Everybody’s Somebody’s Baby – Day Eight
Here’s the next look at a beloved run (of someone) that did not make the Top 158 of the Top Comic Book Runs.
Peter Milligan’s Human Target
Human Target #1-21
Peter Milligan had already written an excellent Human Target mini-series before he launched an ongoing featuring Christopher Chance, the man who will disguise himself as anyone so as to serve as, well, a human target for them. If they suspect assassination, he’ll step in and BE you until the assassins are stopped.
Of course, this being Peter Milligan, the stories were more complex than that – and boy, were they complex!
But the complexity was built around a great understanding for human emotions and the effects of what happens when you really truly “take over” someone else’s life.
Javier Pulido was the original artist, and he was very good, but then Cliff Chiang took over, and he was even better.
The series had crisp, impressive artwork and strong stories – it was a delightful series.
Here is why reader Eric had it high on his list…

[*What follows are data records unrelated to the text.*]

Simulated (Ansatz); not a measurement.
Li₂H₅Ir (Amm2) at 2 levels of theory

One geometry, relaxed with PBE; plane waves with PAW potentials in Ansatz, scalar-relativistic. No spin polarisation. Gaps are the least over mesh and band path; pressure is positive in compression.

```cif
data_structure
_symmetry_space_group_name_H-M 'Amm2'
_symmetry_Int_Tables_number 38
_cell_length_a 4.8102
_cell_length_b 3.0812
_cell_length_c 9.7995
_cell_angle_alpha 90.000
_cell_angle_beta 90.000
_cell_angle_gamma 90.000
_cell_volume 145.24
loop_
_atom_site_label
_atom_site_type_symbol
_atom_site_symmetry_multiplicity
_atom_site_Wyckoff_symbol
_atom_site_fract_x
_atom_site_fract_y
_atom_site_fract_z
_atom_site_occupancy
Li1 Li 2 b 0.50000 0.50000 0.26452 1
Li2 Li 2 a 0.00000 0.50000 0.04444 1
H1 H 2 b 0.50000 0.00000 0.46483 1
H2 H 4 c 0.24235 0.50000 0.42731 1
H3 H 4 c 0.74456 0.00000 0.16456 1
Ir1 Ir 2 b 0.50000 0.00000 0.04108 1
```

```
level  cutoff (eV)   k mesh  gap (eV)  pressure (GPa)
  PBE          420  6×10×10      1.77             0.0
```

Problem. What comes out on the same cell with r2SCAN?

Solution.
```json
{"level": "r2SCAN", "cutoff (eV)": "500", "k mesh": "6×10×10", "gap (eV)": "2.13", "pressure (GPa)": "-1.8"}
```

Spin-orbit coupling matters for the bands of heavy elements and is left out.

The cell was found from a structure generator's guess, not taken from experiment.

Though I did not vote this series number one on my top ten list (as the proprietor of http://www.vicsage.com, I’d be remiss if I didn’t choose the O’Neil/Cowan run of the Question), this was the one pick of my list that I’d hoped would make the top 100, but suspected that others might not have enjoyed it as much as me. Honestly, part of me wanted to write this mini-appreciation just to see if anyone else voted for it at all.
I missed out on the original Human Target mini-series with the late Edvin Biukovic on art, and so my first introduction to Christopher Chance, the titular Human Target, was in the stand-alone “Final Cut” — a psychological thriller in the strictest sense of the word. While working against time to find a kidnapped child star, Chance falls so deeply into his roles — the serial-killing screenwriter Davey King and the perfect WASP husband, Frank White — that the already-strained boundaries of his own identity start to blur. Milligan’s tight story is brought to life by the gorgeous artwork of Javier Pulido — who mimics the style of Saul Bass in the trade dress — and the vibrant colors of Dave Stewart. Were “Final Cut” made into a film, critics would call it the next “Usual Suspects” or “Memento,” and they would be wrong — this hypothetical film would be better.
“Final Cut” segued into a regular Vertigo series that continued Chance’s adventures as a body-double-for-hire for 21 issues, the first five issues with art by Pulido, and the remainder by equally adept artist Cliff Chiang. Chance is not the only character to experience an identity crisis in these issues, as we meet a corporate scapegoat who is able to fake his death in the tragedy of Sept. 11th, a baseball player who’s “lost a step” and turns to drugs and then Chance for help, a member of a 60s radical group who finds himself to not be so radical anymore, and, in the end, Chance’s own crazed ex-assistant, who wants Chance’s identity for his own.
Throughout the series, Milligan uses subject matter that others might advertise as, “Ripped from the headlines,” but unlike when similar timely material is used in television police procedurals, there seems to be a poignancy and a deeper intention here. In Human Target, Milligan and his artistic cohorts are crafting an examination of American identity (the second trade collection is called “Living in Amerika”) after Sept. 11th that at times seems quite potent. This examination never feels complete, but one wonders what Milligan would have been capable of had the series not met its demise after barely 20 issues.